This follows the publication of the findings of a review led by Baroness McGregor-Smith last month. This review found that there were still barriers for people from ethnic minorities (BME) wanting to enter the labour market in the UK.
The review also found that employment rates for people from BME backgrounds are 12% lower than their white counterparts at 62.8%, with just 6% reaching top level management positions. It was estimated that this was costing the UK economy the equivalent of 1.3% in GDP a year.
Business Minister Margot James said: “It simply makes no business sense for people to be left behind because of their ethnic background and I am asking FTSE 350 companies to play their part in driving the agenda for greater diversity in the workplace.
“Genuine and lasting change must come from within the business community and I encourage companies to take forward Baroness McGregor-Smith’s recommendations.”
In her letter, James called on the UK’s largest companies to take up key recommendations from the review including: publishing a breakdown of their workforce by race and pay; setting aspirational target and nominating a board member to deliver on those targets.
McGregor-Smith, said: “I’m delighted to see the government playing its part in calling on the UK’s largest businesses to improve diversity and inclusion in the workplace.
“FTSE 350 companies must help to bring about change by committing to greater transparency and accountability on this vitally important issue as set out in the recommendations in my review.“
In the coming months, James will chair the first meeting of the Business Diversity and Inclusion Group set up following the publication of the McGregor-Smith Review. The government said the group will bring together business leaders and organisations to coordinate action to remove barriers in the workplace. Participants will include McGregor-Smith, Sir Philip Hampton and Dame Helen Alexander, who are leading a review aimed at increasing female leadership in FTSE companies and Sir John Parker, who has concluded a consultation on recommendations to increase BME representation in the boardroom.

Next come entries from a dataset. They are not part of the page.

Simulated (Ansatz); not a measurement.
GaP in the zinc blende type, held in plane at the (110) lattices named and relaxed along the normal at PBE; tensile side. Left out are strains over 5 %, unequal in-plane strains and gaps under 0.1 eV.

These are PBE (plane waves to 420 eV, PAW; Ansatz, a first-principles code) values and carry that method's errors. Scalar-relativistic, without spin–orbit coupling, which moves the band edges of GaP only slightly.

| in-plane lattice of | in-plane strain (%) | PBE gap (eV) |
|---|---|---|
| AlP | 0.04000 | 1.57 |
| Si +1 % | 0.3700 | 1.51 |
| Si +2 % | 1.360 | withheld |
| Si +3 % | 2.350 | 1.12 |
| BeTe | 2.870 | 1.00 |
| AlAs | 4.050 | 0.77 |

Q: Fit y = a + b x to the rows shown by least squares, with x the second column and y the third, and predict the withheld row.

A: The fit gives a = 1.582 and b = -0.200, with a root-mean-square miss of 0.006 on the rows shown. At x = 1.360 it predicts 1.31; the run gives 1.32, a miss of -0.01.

Separately the Guardian newspaper has published research in the Directory of Social Change which shows that female representation on the companies on 399 companies analysed stands at 22%, however this is higher than similar research in 2013, when the overall percentage of women on boards was just 13%.
The Guardian found that 16% of companies in the 2017 research sample had no female board members at all. While this compares with just 33% in 2013, the Guardian said it ws astonishing that so many boards continued to exclude women entirely.